The problem is, Christians are just lying on the mat, ko’d by the various assaults against them and their faith. We’ve gotta get up off that mat people. How can Public Catholic help that happen?

 

 

  • peggy-o

    Rebecca, this is an excellent blog for the kingdom, communications and interaction. I speak as a professional communicator (not with com boxes but video and audio) and have a successful (not financially public servant) career with quality productions. Your writing is top notch with a good balance tone, style and content.

    I am so busy that your blog is the only faith one I keep up with and comment. I share with my kids , family and friends often and use the information in talking with others. Maybe we need more specific call to action brainstorming dialogues once a month perhaps to generate more ideas and plans.
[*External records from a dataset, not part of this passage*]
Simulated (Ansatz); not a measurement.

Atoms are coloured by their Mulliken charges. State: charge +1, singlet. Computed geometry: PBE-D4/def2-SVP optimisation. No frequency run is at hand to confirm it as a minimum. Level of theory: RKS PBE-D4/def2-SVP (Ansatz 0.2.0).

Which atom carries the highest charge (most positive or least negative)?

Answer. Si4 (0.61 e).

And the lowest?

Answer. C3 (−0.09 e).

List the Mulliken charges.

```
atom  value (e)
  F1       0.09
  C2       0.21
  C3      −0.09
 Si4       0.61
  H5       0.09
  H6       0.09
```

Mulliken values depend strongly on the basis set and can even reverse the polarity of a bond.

    My only frustrations have been after thoughtful posts reading counter comments from the se folks, but I like some of them and pray for conversion and should reply more to support Christian truth and love. I’ll support your choices and direction here and pray for your and our success!

  • SisterCynthia

    Perhaps the biggest thing I get by coming here, unique in my “world,” is a greater understanding of Catholicism and what is going on in the Catholic Church, people and situations to pray for, and encouragement to see what the Lord is up to beyond my own denomination or even America. Posters like Fabio and others from outside the US are good to learn from, too, since they have different perspectives to offer. I am still trying to sort out how to interact with integrity with those who oppose parts or all of the Christian message–it’s easier to just keep that side of myself seperated from those who I know it will likely offend, but that stance seems to be both disingenuous and less and less tenable. I don’t know if this will help you, but it sums up why I frequent this blog. :)

  • http://ashesfromburntroses.blogspot.com/ Manny

    I like your blog Rebecca. I don’t know if I have any constructive criticism. When a few people who comment got overly aggressive with the number of comments and were in essence taking over the blog, you had the perfect solution to limit the number of comments any single person can make to any given post. That was the only thing that gave me some displeasure here. Specific political and news of the day issues don’t bring me closer to Christ no matter who writes on them, but you mix it up with faith filled posts. That’s a nice mix.

  • Ironic77

    Rebecca, Thank you for everything you do. Although I am still discerning what God wants me to do to get off the mat, at least you blog has helped me to realize that as a Catholic, I am being attacked and asked to do my part to defend the Faith and bring Christ to those who need Him. I look forward to more encouragement and pray daily for direction. Thank you for all you do.

  • Ray Glennon

    Rebecca, I am a newcomer to your blog (4-6 weeks ago?) and it has been a blessing to me. Your objective of providing a voice for the Public Catholic–both as an objective and a name–is exactly what I have experienced in the brief time I have been able to share with you and your dedicated followers. Your posts and the comments have informed me and challenged me to become more Public in how I live my Catholic life and for that I am thankful.

    I also endorse the approach that you have taken in managing the comments and choosing to participate in the discussion when appropriate. As a result, you have created a welcoming and stimulating environment where ideas on important issues can be exchanged.

    While I haven’t been a participant long enough to offer any suggestions for improvement, I want to emphasize the value I receive from Public Catholic, to thank you for creating and sustaining this blog, and to strongly encourage your continued commitment and dedication to this important and faith-filled public service.

    Twitter
    @rayglennon:disqus

    • hamiltonr

      Ray, you have made my day … maybe my week. Blessings.

  • FW Ken

    Rebecca, when I was young, I thought that Christians ought not be involved in political matters, but should rely on the Lord and the power of prayer and faith. Yeah, I know… that was then, this is now. Back then, the Religious Left was high and mighty, riding the coattails of the Civil Rights Movement, was protesting Vietnam, the draft, and then they pushed the war on poverty. Then here comes the Religious Right, pushing their agenda.

    Here’s my point: the varied political currents of the past 50 years are confused. This blog helps me explore the intersection of Faith and the public forum, plus it sharpens my thinking on the hot button issues where Faith touches law, especially Constitutional law.

    Plus one more thing: as a Democrat, you have a particular voice confusing the culture of death in your party. That voice needs the widest possible hearing.

  • Allison Grace

    I always learn something when I read your words, and sometimes I get shaken and have to think about things I hadn’t yet (everything from can a democrat really love Jesus –don’t laugh; I grew up strict fundamentalist and this was unthinkable even a year ago–to chaste homosexuality to my response to our pope). This blog has become very important to me as a new Catholic. Affectionately, Allison.